Guest column: Benton County needs to re-evaluate LFO system
Legal Financial Obligation (LFO) is a term that has a certain amount of gravitas.
It does indeed carry a lot of weight for scores of indigent people in Benton County, and in many other jurisdictions throughout the United States. In many instances, the LFO far exceed the value of the underlying offense. Individuals find themselves behind bars, not because of the initial act that brought them to the court, but because financial reality makes it impossible for them to pay the draconian fees imposed by the courts.
There are numerous categories of LFOs listed for Washington courts, including court filings, bench warrants, jury fees, and a catch all of “other fines.” Costs can quickly add up to thousands of dollars. Taxpayers end up footing the bill for incarceration and get nothing in return, aside from a bill for additional staff to deal with jail overcrowding issues.
The system has drawn comparisons to the “debtor’s prisons,” which thrived in Medieval times and the Victorian Era, but were banned by most Western civilizations nearly 200 years ago. Two major distinctions exist between the debtor’s prisons of days past and the LFO burden that is responsible for between 20 percent and 25 percent of the prison population in Benton County:
▪ Debtor’s prisons originally were established to jail recalcitrant borrowers — those who refused or were not able to pay private debt. The power of the courts was invoked to force payment. In the modern version, the courts themselves impose the debt.
▪ The “original” debtor’s prisons were ecumenical in their application of justice — the well-to-do were subject to incarceration along with the destitute. In fact, two signers of the Declaration of Independence spent time in jail for neglecting loans. In today’s justice system, the well off pay their fines and go home; the poor enter a revolving door of fines, fees and little opportunity to get free of the system.
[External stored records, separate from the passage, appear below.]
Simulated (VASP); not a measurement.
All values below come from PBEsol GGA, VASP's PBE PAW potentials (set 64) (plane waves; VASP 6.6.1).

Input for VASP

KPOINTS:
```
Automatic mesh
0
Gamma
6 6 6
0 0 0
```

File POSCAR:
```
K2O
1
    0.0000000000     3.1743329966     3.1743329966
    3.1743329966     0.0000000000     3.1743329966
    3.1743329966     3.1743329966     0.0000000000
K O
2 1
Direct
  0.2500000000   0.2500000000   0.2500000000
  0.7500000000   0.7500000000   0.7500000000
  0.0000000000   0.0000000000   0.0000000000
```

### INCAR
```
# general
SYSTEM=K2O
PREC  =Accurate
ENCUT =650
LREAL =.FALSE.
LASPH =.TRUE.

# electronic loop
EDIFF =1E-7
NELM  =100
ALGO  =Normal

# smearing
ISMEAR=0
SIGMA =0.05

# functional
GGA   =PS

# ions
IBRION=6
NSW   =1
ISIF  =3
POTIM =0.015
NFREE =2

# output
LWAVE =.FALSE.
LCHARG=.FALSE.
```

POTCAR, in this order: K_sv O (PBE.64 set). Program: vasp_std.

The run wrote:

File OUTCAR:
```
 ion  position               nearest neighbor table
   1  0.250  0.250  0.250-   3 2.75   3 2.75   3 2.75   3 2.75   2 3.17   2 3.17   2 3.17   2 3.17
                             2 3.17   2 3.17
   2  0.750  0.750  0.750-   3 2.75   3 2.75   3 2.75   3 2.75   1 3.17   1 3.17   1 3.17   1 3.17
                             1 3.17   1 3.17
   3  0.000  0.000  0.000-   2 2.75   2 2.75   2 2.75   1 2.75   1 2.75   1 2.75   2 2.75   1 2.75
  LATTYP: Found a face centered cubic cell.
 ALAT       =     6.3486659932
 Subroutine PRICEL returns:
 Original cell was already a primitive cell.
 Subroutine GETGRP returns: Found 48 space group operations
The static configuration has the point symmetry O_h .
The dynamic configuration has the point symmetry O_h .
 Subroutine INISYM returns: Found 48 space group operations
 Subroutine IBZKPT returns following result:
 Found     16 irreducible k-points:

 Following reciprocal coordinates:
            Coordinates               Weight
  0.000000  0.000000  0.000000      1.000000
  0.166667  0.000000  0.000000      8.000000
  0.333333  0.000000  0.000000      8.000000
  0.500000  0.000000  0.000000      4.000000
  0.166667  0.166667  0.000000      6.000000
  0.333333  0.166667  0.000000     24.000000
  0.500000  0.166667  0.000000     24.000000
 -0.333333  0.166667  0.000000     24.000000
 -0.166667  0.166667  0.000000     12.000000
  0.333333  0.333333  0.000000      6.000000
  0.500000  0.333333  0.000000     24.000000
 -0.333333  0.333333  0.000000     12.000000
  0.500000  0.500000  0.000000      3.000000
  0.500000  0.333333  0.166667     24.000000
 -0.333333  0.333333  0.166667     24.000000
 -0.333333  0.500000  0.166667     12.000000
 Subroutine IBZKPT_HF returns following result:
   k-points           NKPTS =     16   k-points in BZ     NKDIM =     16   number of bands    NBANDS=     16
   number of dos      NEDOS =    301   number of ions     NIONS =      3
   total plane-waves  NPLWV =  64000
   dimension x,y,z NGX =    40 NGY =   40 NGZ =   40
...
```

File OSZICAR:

The Washington state Legislature commissioned a report in 2008, which found that only a small amount of the assessed fees are ever recovered. The system continues to provide no financial benefit for the courts, since costs routinely exceed funds recovered, or for the defendants who find themselves trapped in the system with little chance for improving their lot.
Both the U.S. Supreme Court and the Washington Supreme Court have required that trial courts must determine an offender’s ability to pay — only those who willfully refuse can be jailed. Unfortunately, judges don’t even conduct an assessment of the defendant’s ability to pay before sentencing them to jail time, making the willfulness evaluation arbitrary at best.
The Benton County court system is one of the few jurisdictions in Washington that continues to practice this particular form of “justice,” despite criticism from the county prosecutor’s office and the county commissioners. Other courts have found a more productive means to enforce judgments without operating a program that loses money and does not overcrowd the jail system. On Oct.6, the American Civil Liberties Union of Washington filed a lawsuit on behalf of people who were directly affected by this practice. Perhaps the lawsuit will be enough to prompt a re-evaluation of this system. Common sense does not seem to be enough.
In 1964, President Lyndon B. Johnson declared War on Poverty, noting that “many Americans live on the outskirts of hope — some because of their poverty and some because of their color, and all too many because of both. Our task is to help replace their despair with opportunity.” Unfortunately, 50 years later, the war goes on; in Benton County, the battle strategy is to take more prisoners.
Larry Oates is a member of the Washington State Bar Association and a founding member of the Benton Franklin Dispute Resolution Center. He lives in Benton City.